We will add the other steps with similar configurations for invoking the corresponding Lambda functions.

The first two steps: fetch customer and fetch price are not dependent on each other. So we can call them in parallel.

Our state machine after adding these two steps looks like this in the visual editor:

checkout process with 2 steps

As we can see in this visual, our state machine consists of 2 states: fetch customer and fetch price. We have defined these steps as 2 branches of a state of type parallel which allows the state machine to execute them in parallel.

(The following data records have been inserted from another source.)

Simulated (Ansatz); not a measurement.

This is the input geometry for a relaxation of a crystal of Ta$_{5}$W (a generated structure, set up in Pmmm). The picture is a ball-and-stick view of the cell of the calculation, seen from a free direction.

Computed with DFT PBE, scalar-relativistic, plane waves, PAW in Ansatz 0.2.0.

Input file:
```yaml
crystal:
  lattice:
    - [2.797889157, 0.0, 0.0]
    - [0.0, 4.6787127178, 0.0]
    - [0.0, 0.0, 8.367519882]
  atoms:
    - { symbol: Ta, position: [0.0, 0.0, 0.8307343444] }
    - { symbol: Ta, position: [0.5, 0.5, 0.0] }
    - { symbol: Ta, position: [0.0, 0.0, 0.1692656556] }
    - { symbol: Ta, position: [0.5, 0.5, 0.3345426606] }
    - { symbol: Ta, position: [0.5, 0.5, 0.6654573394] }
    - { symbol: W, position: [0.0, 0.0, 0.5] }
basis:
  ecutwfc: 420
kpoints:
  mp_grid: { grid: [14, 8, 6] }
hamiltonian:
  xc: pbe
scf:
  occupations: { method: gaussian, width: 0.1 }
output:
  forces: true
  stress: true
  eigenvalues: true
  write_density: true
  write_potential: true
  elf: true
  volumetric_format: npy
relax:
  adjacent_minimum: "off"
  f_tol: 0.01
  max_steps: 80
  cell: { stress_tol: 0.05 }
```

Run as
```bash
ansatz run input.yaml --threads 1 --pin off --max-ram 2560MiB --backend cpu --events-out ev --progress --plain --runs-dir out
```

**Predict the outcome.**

The corresponding definition of the state machine built so far in Amazon States Language (ASL) looks like this:

{
  "Comment": "state machine for checkout process",
  "StartAt": "Parallel",
  "States": {
    "Parallel": {
      "Type": "Parallel",
      "Branches": [
        {
          "StartAt": "fetch customer",
          "States": {
            "fetch customer": {
              "Type": "Task",
              "Resource": "arn:aws:states:::lambda:invoke",
              "OutputPath": "$.Payload",
              "Parameters": {
                "Payload.$": "$",
                "FunctionName": "arn:aws:lambda:us-east-1:926501103602:function:fetchCustomer:$LATEST"
              },
              "End": true
            }
          }
        },
        {
          "StartAt": "Map",
          "States": {
            "Map": {
              "Type": "Map",
              "Iterator": {
                "StartAt": "fetch price",
                "States": {
                  "fetch price": {
                    "Type": "Task",
                    "Resource": "arn:aws:states:::lambda:invoke",
                    "OutputPath": "$.Payload",
                    "Parameters": {
                      "Payload.$": "$"
                    },
                    "End": true
                  }
                }
              },
              "End": true
            }
          }
        }
      ],
      "Next": "Pass"
    },
    "Pass": {
      "Type": "Pass",
      "End": true
    }
  }
}

We have put the fetch price state as a child state of a map state. The map state allows the state machine to iterate over each item in the cart to fetch their price by executing the task state: fetch price.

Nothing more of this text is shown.